In today’s News and Commentary: The DOL proposed making millions more workers eligible for overtime pay; Ben Sachs spoke with Harvard Law Today about the labor movement’s momentum; and the NLRB overruled key aspects of a Trump-era precedent on unilateral changes to terms and conditions of employment and returned to the pre-Trump-era standard for determining whether worker activities are protected under the Act.

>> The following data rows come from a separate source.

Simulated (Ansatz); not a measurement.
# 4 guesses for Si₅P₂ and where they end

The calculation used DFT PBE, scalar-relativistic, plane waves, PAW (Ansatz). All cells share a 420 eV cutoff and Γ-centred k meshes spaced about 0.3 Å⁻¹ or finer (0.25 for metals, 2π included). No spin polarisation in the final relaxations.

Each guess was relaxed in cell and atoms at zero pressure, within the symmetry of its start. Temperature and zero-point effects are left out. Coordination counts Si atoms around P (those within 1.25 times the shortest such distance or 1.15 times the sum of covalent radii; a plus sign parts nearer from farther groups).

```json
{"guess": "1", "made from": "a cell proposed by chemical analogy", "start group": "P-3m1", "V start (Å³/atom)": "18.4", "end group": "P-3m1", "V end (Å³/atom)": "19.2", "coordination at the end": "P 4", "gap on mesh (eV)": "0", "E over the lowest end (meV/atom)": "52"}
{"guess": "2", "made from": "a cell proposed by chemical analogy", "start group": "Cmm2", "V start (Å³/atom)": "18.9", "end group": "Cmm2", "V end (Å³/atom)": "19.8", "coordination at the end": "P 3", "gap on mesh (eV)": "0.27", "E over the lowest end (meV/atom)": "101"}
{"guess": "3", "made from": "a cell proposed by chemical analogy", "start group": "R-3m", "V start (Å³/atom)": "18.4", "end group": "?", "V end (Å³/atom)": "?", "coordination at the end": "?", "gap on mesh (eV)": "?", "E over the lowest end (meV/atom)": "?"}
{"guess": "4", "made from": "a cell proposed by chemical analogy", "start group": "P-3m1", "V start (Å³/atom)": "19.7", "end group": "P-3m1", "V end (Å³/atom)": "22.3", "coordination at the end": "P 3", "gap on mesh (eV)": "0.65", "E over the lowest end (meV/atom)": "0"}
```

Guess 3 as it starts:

The Fair Labor Standards Act requires employers to pay workers time-and-a-half when they work more than 40 hours a week, but it exempts salaried workers working in a “bona fide executive, administrative, or professional capacity” if those workers make above a threshold amount per year. As the Economic Policy Institute has explained, the FLSA mandates that the DOL set the salary level below which workers qualify for overtime pay –– a hugely important metric, because a too-low threshold that does not account for inflation contributes to wage stagnation for workers. AP reports that, in the 1970s, 60% of salaried workers were entitled to overtime pay. But with the current threshold of $35,568 per year (a number set by the Trump Administration, which raised the threshold from $23,660), only about 15% of salaried workers are entitled to overtime pay. The Obama administration had set the threshold at more than $47,000, but a district court in Texas blocked the change on the grounds that it ignored the “job duties” element of the FLSA overtime exemption and in effect “categorically exclude[d]” certain workers from the exemption “based on salary level alone.”
Yesterday, the DOL under President Biden has proposed to raise the overtime exemption salary threshold to $55,000 per year, a change which is estimated to bring 3.6 million workers under the protection of the FLSA’s overtime mandate. With this change, 27% of salaried workers would be eligible for overtime pay. Challenges from the business community are imminent.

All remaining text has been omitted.